Question 535145
Assuming the chance of a misprint being on any page is uniform and that each 

misprint is an independent event, we can think of a misprint being randomly 

assorted into 600 pages and this occurrence happening 200 times. Therefore, the 

probability a misprint will go to any page is 1/600 since there are 600 pages and 

a misprint may go into any of them evenly. Then, like flipping coins, the next 

misprint event happens independently of the previous one and so its probability of 

going to any page is also 1/600, and so on and so on for all 200 misprints. Then, 

just like coins, you can multiply their probabilites together. For example, what 

is the probability of flipping 3 Heads in 3 coin tosses: Simply (1/2)*(1/2)*(1/2). 

The same logic can be used here: For instance, the probability that one page will 

have all 200 misprints is (1/600)^200.
 Part (a) asks that there are exactly 2 misprints on one page and the other 198 

misprints must be on the other 599 pages. So you can do 
(1/600) * (1/600) * (599/600)^198 * 200C2
where 200C2 is 200 Choose 2 or C(200,2) [Combinations: I'll explain later]

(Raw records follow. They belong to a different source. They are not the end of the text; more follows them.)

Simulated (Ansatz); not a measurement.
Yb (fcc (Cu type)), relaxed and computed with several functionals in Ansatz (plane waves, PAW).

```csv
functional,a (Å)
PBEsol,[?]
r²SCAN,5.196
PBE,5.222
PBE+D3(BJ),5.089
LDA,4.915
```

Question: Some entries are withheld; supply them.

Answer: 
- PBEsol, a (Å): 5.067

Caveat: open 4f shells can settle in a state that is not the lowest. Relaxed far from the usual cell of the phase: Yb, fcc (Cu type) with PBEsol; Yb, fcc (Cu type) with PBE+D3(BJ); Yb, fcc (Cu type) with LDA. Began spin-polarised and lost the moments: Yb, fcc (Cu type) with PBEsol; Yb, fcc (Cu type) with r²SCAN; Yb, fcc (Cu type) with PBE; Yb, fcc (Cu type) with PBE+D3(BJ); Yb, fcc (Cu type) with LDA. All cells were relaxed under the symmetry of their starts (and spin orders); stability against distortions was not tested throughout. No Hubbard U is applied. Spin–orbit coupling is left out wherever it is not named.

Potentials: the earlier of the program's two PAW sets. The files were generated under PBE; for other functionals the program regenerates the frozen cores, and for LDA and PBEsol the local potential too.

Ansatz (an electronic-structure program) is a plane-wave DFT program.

Part (b) asks that one page contains 2 or more misprints. We could calculate the 

probability of a page getting exactly 2 misprints and then add to it the 

probability of getting exactly 3 misprints and then add the probability of getting 

exactly 4 misprints and so on, but that is time consuming so we can just subtract 

the probability of getting exactly one misprint on that page and exactly no misprints on  

that page from 1, since this is the same probability. So

1 - (1/600) * (599/600)^199 * 200C1 - (599/600)^200 * 200C0

To convince yourself of this logic, use smaller numbers and work with actual 

paper. For example, suppose you have only 6 pages and 2 misprints going among 

them. A misprint may go to the 6 pages evenly. So the chance page 1 will have 2 

misprints is :

(1/6) * (1/6)
The first misprint must go to page 1 AND the second misprint must go to page 1.

exactly one misprint:

(1/6) * (5/6) + (5/6) * (1/6)
The first misprint must go to page 1 AND the second misprint must go to pages 2-6
OR
The first misprint must go to pages 2-6 AND the second misprint must go to page 1

no misprints:

(5/6) * (5/6)
The first misprint must go to pages 2-6 AND the second misprint must go to pages 2-6.

one or more misprints:
(1/6) * (5/6) + (5/6) * (1/6) + (1/6) * (1/6) = 1- (5/6) * (5/6)
Either write the case for exactly one misprint plus the case for exactly two 

misprints or subtract the case for exactly no misprints from one. 

Even though I write first and second misprint, they are independent events so the order of 

the misprints is inconsequential but to keep track of which misprint goes where, I 

order them.

Now imagine you have four misprints in 6 pages.

P(Exactly 4 misprints on a given page) =
(1/6) * (1/6) * (1/6) * (1/6)

P(Exactly 3 misprints on a give page) =
(1/6)*(1/6)*(1/6)*(5/6) + (1/6)*(1/6)*(5/6)*(1/6) + (1/6)*(5/6)*(1/6)*(1/6) +
(5/6)*(1/6)*(1/6)*(1/6) = (1/6)*(1/6)*(1/6)*(5/6)*4

P(Exactly 2 misprints on a given page) =
(1/6)*(1/6)*(5/6)*(5/6) + (1/6)*(5/6)*(1/6)*(5/6) + (1/6)*(5/6)*(5/6)*(1/6) + 
(5/6)*(1/6)*(1/6)*(5/6) + (5/6)*(1/6)*(5/6)*(1/6) + (5/6)*(5/6)*(1/6)*(1/6) =
6 * (1/6)*(1/6)*(5/6)*(5/6)

As you can see, the number being multiplied is just the differnt combinations of 

misprints appearing from the total number of misprints. So nCr = (# of total 

misprints) C (# of misprints appearing on target page). For the case of exactly 2 

misprints on a given page that preceded, this is 4C2 or 6.